On Thu, 20 Jan 2005 03:42:51 GMT, "Colin W Kingsbury"
wrote:
"nobody" wrote in message
...
By september, I suspect that the A380 will have done enough test flights
to provide a good idea on what it will truly be capable of. That is when
we may see more airlines buying into the 380 now that they know whether
it meets its promises or not.
OK, but none of this addresses the real core question of what the market
actually wants. I believe the A380 probably has a very good future in air
cargo, but it remains an open question how widely it will prove profitable
in passenger service. Boeing guessed right with the 747, France/UK got it
beautifully wrong with Concorde. Clearly this is the right plane for flying
from Tokyo to Singapore. I read in one story that about half of A380s are
expected to operate between just 10 airports, which is believable.

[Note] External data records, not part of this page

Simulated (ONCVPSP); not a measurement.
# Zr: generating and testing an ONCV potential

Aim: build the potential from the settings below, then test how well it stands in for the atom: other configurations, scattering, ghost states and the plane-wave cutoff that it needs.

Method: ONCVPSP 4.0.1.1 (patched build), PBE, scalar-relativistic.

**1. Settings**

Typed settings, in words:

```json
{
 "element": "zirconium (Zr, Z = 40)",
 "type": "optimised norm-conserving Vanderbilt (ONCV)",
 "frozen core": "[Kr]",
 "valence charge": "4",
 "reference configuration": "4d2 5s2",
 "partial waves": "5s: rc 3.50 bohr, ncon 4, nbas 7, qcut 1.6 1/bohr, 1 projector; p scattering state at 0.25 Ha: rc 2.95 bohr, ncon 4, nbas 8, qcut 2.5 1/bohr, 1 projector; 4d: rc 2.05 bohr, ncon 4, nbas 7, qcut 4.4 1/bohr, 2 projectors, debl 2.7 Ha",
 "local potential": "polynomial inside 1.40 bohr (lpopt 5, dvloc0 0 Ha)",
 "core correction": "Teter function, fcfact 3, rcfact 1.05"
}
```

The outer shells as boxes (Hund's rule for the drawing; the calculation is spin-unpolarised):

There's a question in here about how fast and in what way the market for air
travel will grow. There are to the best of my knowledge no 747s operating in
domestic service in the US (except the occasional repositioning flight) even
on trans-continental flights that are as long as trans-Atlantic routes.
Hub-and-spoke carriers are being bled to death by the point-to-point LCCs,
who mostly operate 737-size planes. But compared to Asia and Europe, the US
is larger and more sparsely populated,
What definition do you use that makes the US larger than Asia?